Most American Catholics do support Israel. However, throughout much of the rest of the world Catholics are still anti-Semitic. I am almost afraid to post this because it's by Alan Dershowitz, who is most certainly leftist. OTOH, his defense of Israel is always eloquent and his enumeration of problems within the Catholic church is sadly accurate.
Read the editorial, which originally appeared in The Jerusalem Post back in July, carefully. It is not an indictment of Catholocism, but rather some elements within the church, especially one important cardinal.
Would-be pope crosses the line into anti-Semitism
Alan Dershowitz
When does anti-Zionism cross the line into anti-Semitism? That is a question roiling college and university campuses across the world.
Harvard's President Lawrence Summers helped to stimulate constructive debate about this issue when he urged students and professors to "vigorously" challenge Israeli policies with which they disagree, but he condemned as "anti-Semitic in their effect if not their intent" calls to single out only Israel for such extreme sanctions as divestment and boycott.
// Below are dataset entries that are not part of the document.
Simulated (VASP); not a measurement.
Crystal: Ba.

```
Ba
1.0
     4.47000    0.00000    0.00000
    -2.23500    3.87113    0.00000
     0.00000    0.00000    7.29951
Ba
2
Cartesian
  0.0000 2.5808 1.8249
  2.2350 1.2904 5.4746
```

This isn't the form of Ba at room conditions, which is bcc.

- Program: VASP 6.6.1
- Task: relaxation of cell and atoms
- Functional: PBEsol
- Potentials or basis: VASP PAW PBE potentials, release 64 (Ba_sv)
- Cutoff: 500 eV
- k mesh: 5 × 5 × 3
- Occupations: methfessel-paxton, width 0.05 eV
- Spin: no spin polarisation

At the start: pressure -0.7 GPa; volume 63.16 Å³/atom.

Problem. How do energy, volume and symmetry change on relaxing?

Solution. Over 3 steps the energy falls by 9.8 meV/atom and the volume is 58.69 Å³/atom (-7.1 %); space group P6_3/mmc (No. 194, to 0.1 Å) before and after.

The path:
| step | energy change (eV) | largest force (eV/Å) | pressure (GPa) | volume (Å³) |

New York Times columnist Thomas Friedman joined this debate by writing that "Criticizing Israel is not anti-Semitic, and saying so is vile. But singling out Israel for opprobrium and international sanction out of all proportion to any other party in the Middle East is anti-Semitic, and not saying so is dishonest." I too have joined this debate in my new book, "The Case for Israel," in which I argue that "it is important to understand that although criticism of Israel is not by itself anti-Semitism, there are certain kinds of criticism of Israel that are clearly anti-Semitic, even if the word Jew is never mentioned.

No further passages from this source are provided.